Tony DeRose, Pixar’s senior scientist, gave a lecture on “Math in the Movies” at New York’s Museum of Mathematics. His job consists of translating principles of arithmetic, geometry and algebra into computer software that can render objects or power physics engines. He gave the talk in part to explain why aspiring animators and game designers need to have a solid base in mathematics.

DeRose has far more than just a basic understanding of math. He earned a PhD in computer science, focusing on computational physics and spent a decade as a professor of computer science and engineering at the University of Washington.

“This is the first instance of the Math Encounters lecture series at MoMath’s new campus in midtown Manhattan, but DeRose given a version of this talk many times before, continually updating it as Pixar’s technology improves and fans want to hear about the latest films,” writes The Verge.
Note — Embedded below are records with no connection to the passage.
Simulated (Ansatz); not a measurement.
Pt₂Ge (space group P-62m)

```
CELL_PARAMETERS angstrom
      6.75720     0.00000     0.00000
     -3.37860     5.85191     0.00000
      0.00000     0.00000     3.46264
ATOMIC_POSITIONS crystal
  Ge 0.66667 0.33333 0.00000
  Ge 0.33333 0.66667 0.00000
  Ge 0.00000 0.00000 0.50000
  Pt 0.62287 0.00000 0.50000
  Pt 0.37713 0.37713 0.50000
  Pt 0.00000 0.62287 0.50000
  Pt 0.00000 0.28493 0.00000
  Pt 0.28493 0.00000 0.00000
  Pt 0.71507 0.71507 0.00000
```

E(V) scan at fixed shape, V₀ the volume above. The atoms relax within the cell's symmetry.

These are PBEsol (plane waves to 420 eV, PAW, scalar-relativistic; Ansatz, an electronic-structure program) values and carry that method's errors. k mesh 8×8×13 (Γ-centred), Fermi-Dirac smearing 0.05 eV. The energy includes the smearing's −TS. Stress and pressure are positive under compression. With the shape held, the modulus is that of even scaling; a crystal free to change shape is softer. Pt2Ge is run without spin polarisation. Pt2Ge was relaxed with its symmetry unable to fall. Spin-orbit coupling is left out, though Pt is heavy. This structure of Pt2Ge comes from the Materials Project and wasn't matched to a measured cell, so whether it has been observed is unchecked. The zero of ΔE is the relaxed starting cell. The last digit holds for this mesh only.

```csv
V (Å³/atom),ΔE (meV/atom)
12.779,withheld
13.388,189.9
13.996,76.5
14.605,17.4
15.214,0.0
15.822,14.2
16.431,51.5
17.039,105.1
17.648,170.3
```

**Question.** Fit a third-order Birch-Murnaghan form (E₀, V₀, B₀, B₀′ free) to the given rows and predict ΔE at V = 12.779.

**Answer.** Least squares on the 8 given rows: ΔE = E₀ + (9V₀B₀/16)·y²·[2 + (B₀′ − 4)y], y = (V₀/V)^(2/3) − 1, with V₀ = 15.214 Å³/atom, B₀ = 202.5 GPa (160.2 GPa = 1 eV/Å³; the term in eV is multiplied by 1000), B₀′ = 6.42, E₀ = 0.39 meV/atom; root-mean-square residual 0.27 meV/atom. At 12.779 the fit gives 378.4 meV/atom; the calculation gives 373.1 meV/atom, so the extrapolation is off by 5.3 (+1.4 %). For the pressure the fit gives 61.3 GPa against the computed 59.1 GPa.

“DeRose’s most important contribution to computer animation has come from new ways of quickly generating smooth curves with high fidelity,” notes the article. That practice is now commonplace in every Pixar film. While DeRose and his team continue to come up with advancements in technique, “the studio doesn’t have the same lead in R&D and proprietary software it once had.” That’s in large part to open-source software like Blender, which allows users to do everything Pixar software can do, said DeRose.

“We had a competitive advantage for ten years, but now we get more value by letting everyone contribute,” he said.

At Pixar, he thinks about the following types of things in mathematical terms: “Simulating water is easy,” he said. “What’s hard is, how do you make water more directable?” He explained that while making “Brave,” the main character Merida’s “voluminous, bright red, highly animated curls required building an entirely new physics engine. The studio’s animators had to figure out how to make Merida’s hair beautiful, expressive, and even more living than lifelike. DeRose and his team of scientists had to engineer a model that makes that animation computationally possible,” writes the article.

“Computer animation, DeRose says, frequently deals with modeling objects at greater scale and detail than even physicists typically deal with in their computations,” explains The Verge. Thus, most of his work revolves around finding better algorithms to create that type of scale efficiently.